The Meta team's crucial contribution was therefore to augment reinforcement learning with natural-language processing.
因此,该团队做出的关键贡献是利用自然语言处理来增强强化学习。
Large language models, trained on vast amounts of data to predict deleted words, have an uncanny ability to mimic the patterns of real language and say things that humans might.
以海量数据为基础进行训练,预测删除词的大语言模型具有一种不可思议的能力,可以模仿人类语言的模式,说出人类可能说的话。
For Cicero, the team started with a pre-trained model with a baseline understanding of language, and fine-tuned this on dialogues from more than 40,000 past games, to teach it Diplomacy-specific patterns of speech.
就Cicero来说,团队从对语言有基本理解能力的预训练模型开始,利用过去超过4万场《强权外交》游戏比赛的对话对其进行扩充,以教授它该游戏特有的言语模式。
To play the game, Cicero looks at the board, remembers past moves and makes an educated guess as to what everyone else will want to do next.
在这个游戏中,Cicero需要看着棋盘,记住自己此前的行动,并对其他人的下一步行动做出合理推测。
Then it tries to work out what makes sense for its own move, by choosing different goals, simulating what might happen, and also simulating how all the other players will react to that.
然后,它尝试选择不同的目标,模拟可能发生的情况,以及所有其他参与者对此做出的反应,来判断行动是否合理。
Once it has come up with a move, it must work out what words to say to the others.
一旦决定了如何行动,它要认真思考如何与其他人对话。
To that end, the language model spits out possible messages, throws away the bad ideas and anything that is actual gobbledygook, and chooses the ones, appropriate to the recipients concerned, that its experience and algorithms suggest will most persuasively further its agenda.
为此,语言模型会给出可能的信息,丢弃糟糕的想法和官话,选择最能赢得对手青睐的想法,这些想法是模型根据其经验和算法得出的最有说服力,且最有可能推进其议程的。
Cicero, then, can negotiate, convince, cooperate and compete.
然后,Cicero可以与对手进行谈判、游说、合作和竞争。
Seasoned Diplomacy players will, though, want to know something else: has it learned how to stab?
然而,经验丰富的《强权外交》玩家还想知道一件事:它学会如何背刺了吗?
Stabbing - saying one thing and doing another (especially, attacking a current ally) is seen by many as Diplomacy's defining feature.

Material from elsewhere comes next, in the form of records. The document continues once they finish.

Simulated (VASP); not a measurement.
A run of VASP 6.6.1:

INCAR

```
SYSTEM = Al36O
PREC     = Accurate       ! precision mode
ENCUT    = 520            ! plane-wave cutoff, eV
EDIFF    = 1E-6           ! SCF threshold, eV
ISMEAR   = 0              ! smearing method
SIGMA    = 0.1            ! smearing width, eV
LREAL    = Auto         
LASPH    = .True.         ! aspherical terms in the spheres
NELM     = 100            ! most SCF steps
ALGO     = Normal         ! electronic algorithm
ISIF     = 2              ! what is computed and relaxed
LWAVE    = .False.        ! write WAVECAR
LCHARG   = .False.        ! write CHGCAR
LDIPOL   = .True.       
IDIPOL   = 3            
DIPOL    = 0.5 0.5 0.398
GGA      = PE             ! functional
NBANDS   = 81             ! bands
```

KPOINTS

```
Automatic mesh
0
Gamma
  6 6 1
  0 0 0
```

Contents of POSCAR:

背刺——说一套做一套(尤其是攻击当前的盟友)被许多人视为《强权外交》游戏中的定义性特征。
But, though Cicero did, “strategically withhold information from players in gameplay”, it did not actually stab any of its opponents.
尽管Cicero确实“在战略上对其它玩家隐瞒了信息”,但它实际上没有暗中伤害任何对手。
Perhaps it was this final lack of Machiavellian ruthlessness which explains why it was only in the top 10%, and not victor ludorum.
也许正是由于缺失这种马基雅维利主义的冷酷无情,解释了为什么Cicero只进入了排名前10%,而没有最终成为“总冠军”。